I had something like this happen on my very first voice call (Tele2 network, Sweden, no 4G, 3G on, WiFi on, phone resting on a table and using a headset). With my iPhone 4, call quality was always great (but iOS 6 did change something, as I could hear more of my own voice when using a headset than with previous iOS releases). With my new iPhone 5, the other person sounded overly compressed (low bitrate) and the phone cut out too much background noise in a way reminiscent of some Android phones. It also didn't let me hear much of my own voice which is something I don't like - a phone is supposed to let a certain percentage of what goes into the microphone through to your own speaker. However, I had no problem understanding the person at the other end (the quality was just really poor) and she could her me clearly.

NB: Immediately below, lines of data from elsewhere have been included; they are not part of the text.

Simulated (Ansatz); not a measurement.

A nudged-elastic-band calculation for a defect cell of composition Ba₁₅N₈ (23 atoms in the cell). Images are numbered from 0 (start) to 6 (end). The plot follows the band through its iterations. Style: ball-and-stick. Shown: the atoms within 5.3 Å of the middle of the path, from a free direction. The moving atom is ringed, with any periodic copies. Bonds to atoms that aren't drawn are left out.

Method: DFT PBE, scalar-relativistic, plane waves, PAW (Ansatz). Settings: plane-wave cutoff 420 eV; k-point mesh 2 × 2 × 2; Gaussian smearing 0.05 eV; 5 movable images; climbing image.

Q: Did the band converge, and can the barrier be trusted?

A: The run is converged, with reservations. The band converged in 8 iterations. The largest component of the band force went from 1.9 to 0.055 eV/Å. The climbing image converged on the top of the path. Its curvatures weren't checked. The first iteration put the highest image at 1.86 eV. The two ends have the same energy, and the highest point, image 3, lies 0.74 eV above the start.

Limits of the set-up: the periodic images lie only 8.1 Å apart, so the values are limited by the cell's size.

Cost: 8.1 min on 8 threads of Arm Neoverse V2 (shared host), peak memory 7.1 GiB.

I think this is a software issue as it must have something to do with the audio codec. Of course one call isn't much to go on but the fact that the call quality of my iPhone 4 had a major change between iOS 5 and 6 shows that a lot of things can be changed in software these days. I could just have had a bad connection and maybe I should have redialed but time will tell what this is all about. It does seem unrelated to the network.
And to whoever commented about 1990s analog lines: The late 1990s was probably a high point for the phone network, at least in developed countries. All of the important stuff had gone digital and the overall sound quality was just really, really good. No one had invented VoIP yet so everything was 56 (USA)/64 (Europe) kbit PCM, which made for excellent sound quality.